By action-clicking on a package, you can select the item History. It opens a version history viewer that displays the comments committed along with each version of the selected package (see Figure \(\PageIndex{1}\)). The versions of the package, in this case Perfect, are listed on the left, while information about the selected version is displayed on the right.

\(\bigstar\) Select the Perfect package, right click and select the History item.

The version history viewer. — Figure \(\PageIndex{1}\): The version history viewer provides informaiton about the various versions of a package.

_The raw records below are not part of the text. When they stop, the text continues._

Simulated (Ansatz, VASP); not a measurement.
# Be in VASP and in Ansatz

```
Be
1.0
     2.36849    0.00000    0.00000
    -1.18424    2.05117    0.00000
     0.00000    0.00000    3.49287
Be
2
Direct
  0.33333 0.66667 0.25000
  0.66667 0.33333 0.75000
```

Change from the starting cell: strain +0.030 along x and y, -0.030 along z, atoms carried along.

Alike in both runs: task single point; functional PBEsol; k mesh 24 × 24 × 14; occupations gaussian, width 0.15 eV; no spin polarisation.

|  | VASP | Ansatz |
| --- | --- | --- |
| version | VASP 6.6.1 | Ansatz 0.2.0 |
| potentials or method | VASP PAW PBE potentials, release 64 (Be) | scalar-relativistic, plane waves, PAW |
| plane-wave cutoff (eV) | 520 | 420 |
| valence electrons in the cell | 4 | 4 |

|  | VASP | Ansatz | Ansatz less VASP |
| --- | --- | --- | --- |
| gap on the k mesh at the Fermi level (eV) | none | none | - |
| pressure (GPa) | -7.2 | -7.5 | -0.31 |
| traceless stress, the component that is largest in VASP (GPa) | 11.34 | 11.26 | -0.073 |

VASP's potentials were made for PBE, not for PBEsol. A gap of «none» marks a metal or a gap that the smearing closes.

By action-clicking on a particular version, you can explore the changes with respect to the current working copy of the package loaded in the image, or spawn a new history browser relative to the selected version.

Dependencies

Most applications cannot live on their own and typically require the presence of other packages in order to work properly. For example, let us have a look at Pier¹, a meta-described content management system. Pier is a large piece of software with many facets (tools, documentations, blog, catch strategies, security, etc). Each facet is implemented by a separate package. Most Pier packages cannot be used in isolation since they refer to methods and classes defined in other packages. Monticello provides a dependency mechanism for declaring the required packages of a given package to ensure that it will be correctly loaded.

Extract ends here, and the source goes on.